Borrego Sun - Since 1949

David William Shannon

August 30, 1945 – August 17, 2021


Last updated 10/1/2021 at 2:50pm

Former El Camino College coach and administrator Dave Shannon passed away suddenly on August 17, in San Diego. He was 75 years old.

Dave was a member of the El Camino College athletics family for 31 years and was one of the most highly-decorated and esteemed coaches in Warriors’ history. “The news of Dave Shannon’s sudden passing is hitting us hard today,” ECC Athletic Director Jeff Miera said. “He was a staple of the Warriors’ athletic fabric for more than three decades and his mark and presence is felt at El Camino to this day. He was a beloved member of our Warriors family and I send my thoughts to his loved ones. The world lost a great Warrior.”

He began as an assistant coach for the Warriors’ men’s cross-country in 1976. As the men’s and women’s cross-country coach, Dave’s teams compiled 127 dual-meet wins and just 11 losses. The men’s team took home consecutive state championships in 1983 and 1984 and Dave was voted the California Community College Cross Country Coach of the Year in 1984.

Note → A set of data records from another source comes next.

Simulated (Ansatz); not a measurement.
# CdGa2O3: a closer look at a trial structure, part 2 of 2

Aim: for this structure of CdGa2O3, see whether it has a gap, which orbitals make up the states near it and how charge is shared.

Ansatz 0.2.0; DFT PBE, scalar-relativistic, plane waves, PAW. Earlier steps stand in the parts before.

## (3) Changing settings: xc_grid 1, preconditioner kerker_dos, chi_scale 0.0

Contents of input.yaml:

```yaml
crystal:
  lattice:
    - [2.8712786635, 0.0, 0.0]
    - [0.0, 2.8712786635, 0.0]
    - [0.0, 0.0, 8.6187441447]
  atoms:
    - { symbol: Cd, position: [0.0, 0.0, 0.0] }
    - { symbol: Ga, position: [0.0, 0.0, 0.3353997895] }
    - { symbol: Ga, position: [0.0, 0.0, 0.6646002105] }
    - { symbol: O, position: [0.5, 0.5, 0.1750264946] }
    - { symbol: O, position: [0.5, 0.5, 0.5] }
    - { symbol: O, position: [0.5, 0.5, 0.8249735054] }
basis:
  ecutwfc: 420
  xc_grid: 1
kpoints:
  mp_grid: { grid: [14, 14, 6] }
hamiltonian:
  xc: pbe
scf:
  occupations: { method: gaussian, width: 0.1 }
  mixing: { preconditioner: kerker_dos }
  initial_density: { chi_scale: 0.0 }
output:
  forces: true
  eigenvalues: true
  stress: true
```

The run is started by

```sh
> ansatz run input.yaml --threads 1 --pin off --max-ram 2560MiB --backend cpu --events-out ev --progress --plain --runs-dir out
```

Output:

In 1989, he was promoted to Athletic Director. Dave served as the AD from 1988-2007 while also serving as the Interim Dean of Health Sciences and Athletics from 1999 – 2000. Dave was named to the California Community College Cross-Country and Track and Field Coaches Hall of Fame in 2004 and was inducted into the El Camino Athletics Hall of Fame in 2010.

After his retirement, Dave and his wife Joanie whom he met while they both worked at El Camino, relocated to Borrego Springs where he served as a docent in the California State Park. Later, they relocated to San Diego and acquired a kitty, Sister Mary Grace. In 2014, Joanie passed away. Two years later Dave acquired Duke, a yellow Labrador. Both Duke and “Sissy” have found new loving homes where they now reside.

Dave was such a good friend to many of us here at Hyde Park Villas in San Diego. His balcony was known for the huge collection of cacti. He would bring home from his walks around the neighborhood small succulents and raise them over the years to become towering plants. He was always willing to help wherever there was a need and he enjoyed sharing seasoned advice on any topic. While he was out walking Duke and if you ran into him, you could expect your conversation with him to last sometimes an hour or so. Now more than ever, those conversations with him will be cherished.

In Dean’s words, we are all better people for having had the opportunity to know him. His impact will always be remembered by the lifelong friends he brought together and his positive impact on so many lives. He will be dearly missed by so many.